Sino-Africa Relation; the Sierra Leone Perspective

Wei Jianguo is the Secretary-General of the China Center for International Economic Exchanges. When asked about what impressed him most about Sino-Africa economic cooperation, by CHINA-AFRICA  of  20th December 2011 edition , (a publication by the International Business Daily, at the Ministry of Commerce, in the People’s Republic of China), he specifically looked at China’s investment in  Africa thus, the investment  in Africa by China  has been largely on  infrastructure facilities, educational training and other large projects  and that “China surpasses the United States, France and Japan in their separate African investments…”.  (Photo: John Baimba Sesay, Information Attache, China)

This must be an outstanding impression he must have got, following what China is doing in Africa. Africa, no doubt is, economically and democratically a progress continent, but as written by Zheng Minyi, Africans must face the challenges faced by the fast growth the continent is experiencing.

It should be noted, that there are more than 6,000 branches of Chinese related companies across Africa with some 2,000 investments in the continent. In Malawi for instance, China’s first investment program in that country following the signing of diplomatic ties years back is through the Malawi Cotton project, with funding from the China-Africa Development Fund. This is believed to be the largest China-related agriculture investment in Africa. The China-Africa Development Fund is one of several ways through which Chinese enterprises are encouraged to invest in Africa.

Trade between Ghana and China, according to the publication earlier referred to reach US $ 1.27712 billion exceeding US $ 1 Billion for the first time, according to data in 2007 and   China’s imports from Ghana are to   increase by 150% and such imports include, but not limited to rubber and cocoa.  China, the world’s second largest economy and the largest exporter of manufactured goods has continued to play a leading role in international trade especially across Africa. It has significantly contributed to Africa’s economic growth.

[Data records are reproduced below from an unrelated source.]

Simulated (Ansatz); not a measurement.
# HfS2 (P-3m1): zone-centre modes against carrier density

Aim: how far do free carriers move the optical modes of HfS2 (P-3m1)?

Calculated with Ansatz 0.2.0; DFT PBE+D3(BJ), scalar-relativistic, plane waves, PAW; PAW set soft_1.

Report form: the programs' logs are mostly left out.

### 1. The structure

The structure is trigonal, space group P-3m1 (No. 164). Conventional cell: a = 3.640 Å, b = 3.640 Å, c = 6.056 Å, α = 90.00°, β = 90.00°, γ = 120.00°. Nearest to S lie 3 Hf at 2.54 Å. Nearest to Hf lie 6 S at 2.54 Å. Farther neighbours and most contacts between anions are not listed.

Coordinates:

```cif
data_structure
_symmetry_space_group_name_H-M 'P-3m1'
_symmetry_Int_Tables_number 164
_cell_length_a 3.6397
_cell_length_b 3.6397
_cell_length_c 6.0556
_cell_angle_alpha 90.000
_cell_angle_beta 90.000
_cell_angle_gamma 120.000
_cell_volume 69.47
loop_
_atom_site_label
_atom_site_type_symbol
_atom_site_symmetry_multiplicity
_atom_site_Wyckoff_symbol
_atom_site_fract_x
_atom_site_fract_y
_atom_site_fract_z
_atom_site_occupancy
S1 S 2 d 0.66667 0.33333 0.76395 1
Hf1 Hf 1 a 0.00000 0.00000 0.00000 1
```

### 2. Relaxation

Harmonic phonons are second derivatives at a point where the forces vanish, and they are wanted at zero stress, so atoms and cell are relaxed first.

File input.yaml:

Sierra Leone has been no exception to the socio-economic gains that African countries continue to enjoy from China. Sierra Leone has a Mission in China that is accredited to other countries in South East Asia and Pacific Region like Japan, New Zealand, Singapore, and Vietnam among others.  From the viewpoint of trade relations and economic and technical cooperation, to exchanges and cooperation in the fields of culture, education and health, there have been positive ties between the two countries. Since the establishment of diplomatic ties in the early 1970s, China has continued to be of help to Sierra Leone. The Sino-Sierra Leone cooperation of mutual benefit started from 1984 and it has been making serious progress since then.

Mr. Paul A. Minah, Acting Head of Mission, Sierra Leone Embassy in China, elaborating on how the Mission has been trying to woo investors into Sierra Leone, said “the mission has been in constant touch with genuine investors within China and other countries of accreditation. Periodic meetings are held in the Mission especially with those Chinese companies that are presently in Sierra Leone. The Embassy in China, Mr. Minah explained was also very participatory in the 2010 Shanghai Expo, wherein Sierra Leone businesses people were brought to China and had contact with their Chinese counterparts. The Forum on China-Africa Cooperation (FOCAC) medium is also another forum through which the Embassy has been contacting investors…”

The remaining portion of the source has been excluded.